HOWLAND - Their kitchen didn't look like a munitions depot, but on some mornings Pam Copp and her daughter Lyndsay Leybold are in there - in hair nets and pajamas - readying an all-out cookie assault for troops serving overseas.
"It helps them to remember that people care," said Copp, sitting at the kitchen table with half-dozen labeled stacks of heart-shaped cookies wrapped in plastic.
"We're giving them a sample of home ... We've never met some of these people," said Leybold.
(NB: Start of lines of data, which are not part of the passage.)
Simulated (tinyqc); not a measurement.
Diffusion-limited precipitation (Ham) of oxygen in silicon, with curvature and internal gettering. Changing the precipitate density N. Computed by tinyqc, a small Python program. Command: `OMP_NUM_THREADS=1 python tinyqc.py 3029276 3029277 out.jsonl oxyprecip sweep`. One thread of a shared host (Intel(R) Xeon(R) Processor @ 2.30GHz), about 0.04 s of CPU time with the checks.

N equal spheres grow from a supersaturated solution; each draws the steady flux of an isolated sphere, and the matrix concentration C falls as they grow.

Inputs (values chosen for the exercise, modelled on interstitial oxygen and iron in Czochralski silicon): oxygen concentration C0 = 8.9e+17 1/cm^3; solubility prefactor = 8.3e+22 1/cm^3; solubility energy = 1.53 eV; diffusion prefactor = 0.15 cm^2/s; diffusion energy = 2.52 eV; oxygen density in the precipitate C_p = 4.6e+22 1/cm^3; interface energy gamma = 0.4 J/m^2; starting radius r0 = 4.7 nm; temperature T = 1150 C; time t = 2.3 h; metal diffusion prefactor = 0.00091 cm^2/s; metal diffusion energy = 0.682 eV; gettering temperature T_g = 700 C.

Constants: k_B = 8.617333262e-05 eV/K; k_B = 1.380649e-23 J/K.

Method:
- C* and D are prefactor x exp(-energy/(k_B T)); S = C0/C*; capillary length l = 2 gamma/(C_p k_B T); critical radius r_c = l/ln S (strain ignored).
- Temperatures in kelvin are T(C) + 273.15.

But many soldiers in Iraq benefit from their work. Since August, the mother-daughter team has been sending as many as eight dozen cookies a month overseas as part of a project begun by the Internet web log Operation Baking Gals. The blog, started by Susan Whetzel, uses the iconic Rosie the Riveter poster from World War II as a mascot. Through the site, Whetzel coordinates teams of bakers to ship baked goods to soldiers.
In the weeks that followed their story first breaking, the women say they've conscripted some new bakers while getting more help and notes of thanks from the community.
"We've got some donations from people in the neighborhood and from people at church," Copp said.
On their blog, the two posted an e-mail letter they received from a grateful mother to a soldier.
"I'm crying just thinking of (the care package's) arrival, day after day," the e-mail states.
The teams ship their dozens and dozens of cookies once a month. The objective - apparently - is to cause feelings of shock and awe once the care packages are opened.
"It's so they get bombarded," Leybold said.
Leybold claimed as many as 3,000 people have participated in the project since it began last summer.
The two ship their care packages - stuffed with cookies, jerky, candy, chipotle hot sauce and magazines - once a month, wrapped in plastic to protect the goods from any sand that gets into the box. They have a designated soldier who picks up the box and shares the wealth.
Copp and Leybold's contact was Zachary Sain, from the 910th Airlift Wing, who recently returned home from Iraq, where he was assigned to security forces. The cookies made him pretty popular. Word got around that he was the bag man for a guaranteed shipment of a few dozen cookies each month and pretty soon a lot of people around the Kirkuk Air Base knew who he was.
"I probably got 500-plus cookies. And not just cookies: I got beef jerky and candy and Christmas cards and stuff... They (the soldiers) liked that a lot. Some of them were getting the same thing from some different people but I blew them out of the water. I had about two tons more than they did," Sain said.
The care packages are signed with a Rosie the Riveter card and their e-mail address. So while Sain was making friends with every soldier around the base with a sweet tooth, Copp and Leybold were collecting "thank-yous" from families of the soldiers who sampled their cooking.
"I think some of them were trying to fix us up with their sons," Copp said, laughing.
The two said they traditionally bake "lots and lots" of cookies for Christmas every year. They've experimented with different types of cookies throughout their hobby and seemed particularly proud of a half-coffee half-chocolate flavored cookie.
A few things can't be shipped, however. Chocolate bars would melt into a brick of candy and wrapping paper. Iced cookies won't survive the trip in-tact either, but Copp and Leybold are getting the impression the troops would be willing to sink their teeth into whatever came out of their oven.